Friday, April 20, 2007

Strawberry Celebration Cake

We had a great time last Sunday celebrating the April birthdays with a fantastic outdoor cookout cum potluck dinner.

The hospitable host BP and her husband made most of the yummy food. Too bad I didn't bring a camera to capture the spread. But the grilled chicken and fish were excellent! That made me really envy those who have access to an outdoor grill when the weather turns warmer. OCT and I had fun tending the backup grill, and grilled some sweet potatoes and pork!(both were yummy too!)

Of course a birthday party gave me a perfectly good excuse to bake a cake! I was the usual ambitious self when it comes to celebration cake. I made a chocolate strawberry cake, which consists of chocolate genoise with chocolate mousse, whipped cream with strawberries sandwiched in the center and dark chocolate ganache. With my very limited skill, the genoise layers came out uneven and the eggs in the mousse scrambled, before the right temperature was achieved. I threw away the first batch, and started over again, but the texture didn't improved. Because the mousse tasted fine after straining, I decided to keep it and spread the thin mousse over the genoise. Another layer of whipped cream and strawberries was then added to help to heighten the cake, literally.

Without a proper cake ring, the appearance of the cake suffered. Look at the untidy edges! Not even the thick ganache can do its trick to camouflage that! The decoration on top was OCT's idea eventhough I was the one executed it. White chocolate and fresh fruits are really handy when a novice baker like myself needs to decorate (and camouflage all the flaws!) a cake.

Making this cake is a great learning process. Through the cake, I learned:
- how to make the chocolate genoise, finally. After procastinating for so long.
-the important of using the right instrument the task required. When the recipe required instant thermometer, DON'T use a candy thermometer. It detects temperature too slowly!
-Don't pester your husband when he is watching his favorite tv show, (eventhough he has watched it a dozen times before) or risk being reproached.
-Start planning and baking early and have backup plans in case the cake doesn't turn out the way it should.
-I need to buy an instant read thermometer and some cake rings!( hopefully some decorative tips too)

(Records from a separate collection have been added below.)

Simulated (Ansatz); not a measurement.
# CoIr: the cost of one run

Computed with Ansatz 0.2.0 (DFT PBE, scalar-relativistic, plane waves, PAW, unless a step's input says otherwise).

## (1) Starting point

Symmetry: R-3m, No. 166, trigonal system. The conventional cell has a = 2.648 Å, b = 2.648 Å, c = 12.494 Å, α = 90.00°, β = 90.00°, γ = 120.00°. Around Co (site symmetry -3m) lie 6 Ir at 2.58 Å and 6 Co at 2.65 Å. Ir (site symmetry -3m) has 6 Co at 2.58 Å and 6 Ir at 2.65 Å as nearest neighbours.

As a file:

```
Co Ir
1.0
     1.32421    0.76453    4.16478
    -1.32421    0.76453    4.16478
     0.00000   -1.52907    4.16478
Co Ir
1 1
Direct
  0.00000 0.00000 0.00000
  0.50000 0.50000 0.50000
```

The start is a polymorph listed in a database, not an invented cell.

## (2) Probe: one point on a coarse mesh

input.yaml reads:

Though laborious, this is one cake that I don't mind making again and again, eventhough I have a really long to-try-list awaiting.

Here's the recipe of the genoise, a great building block for this yummy cake.

Chocolate Genoise:
adapted from Alice Medrich's

4 tbsp unsalted butter
1 tsp pure vanilla extract
1/3 cup sifted (before measuring) all purpose flour
1/3 cup sifted (before measuring) Dutch processed cocoa powder
4 large eggs
2/3 cup sugar

Position a rack in the lower third of the oven and preheat the oven to 350F. Line the bottom of the cake pan with parchment paper.

To clarify the butter: in a very small saucepan, or in a narrow glass jar in the microwave, heat the butter without stirring, until it mleted and very hot. The butter will separate into foam on top, clear yellow oil beneath, and water plus some milk solids on the bottom. Simply spoon off and discard the foam on the surface. Transfer 3 tablespoons of the clear yellow butter to a medium heatproof bowl. Add the vanilla to the bowl and set aside.

Sift the flour and cocoa powder three times, return to the sifter and set aside.

In a large heatproof bowl, preferably the bowl of your electric mixer, use a whisk to combine the eggs and sugar thoroughly. Place the bowl in a wide skillet of barely simmering water. Whisking constantly, heat the eggs to lukewarm (about 105F). With an electric mixer, beat the egg mixture at high speed until it has cooled , is tripled in volume, and resembled softly whipped cream. This may takes 3 to 5 minutes, or longer with a less powerful mixer.

Meanwhile, set the bowl of butter and vanilla mixture in the skillet of hot water, with the burner turned off to keep warm.

Sift about one third of the flour and cocoa over the whipped eggs. Use your largest rubber spatula to fold the mixture, quickly but gently, until combined. Fold in half the remaining flour, then fold in the rest. Remove the butter mixture from the skillet. Scoop about 1 cup of the batter into the bowl and fold together until completely combined. Fold the butter mixture into the remaining mixture. Turn the batter into the prepared pan and tilt to level.

Bake until the cake begins to shrink slighly around the edges and the top springs back when pressed with finger, 35 to 40 minutes. Cool the cake completely in the pan on a rack.

To unmold, run a small knife or spatula around the inner edges of the pan to release the cake. Invert it onto a rack and remove the parchment liner. Turn the cake right side up, so that the skin on top of the cake does not stick to the rack. (The genoise can be wrapped and refrigerated for 2 days or frozen up to 3 months.)

I used the chocolate ganache made
here to cover the cake.


bp said...

Thank you so very much for this very yummy and great-looking cake, that we all enjoyed! I especially like the rum in it ;p

Suzanne said...

What a beautiful cake! Just curious, did you use a soaking syrup for the cake? If so, was a liqueur added to the syrup? I’m wondering what kind of liqueur you would use with strawberries. Thank you!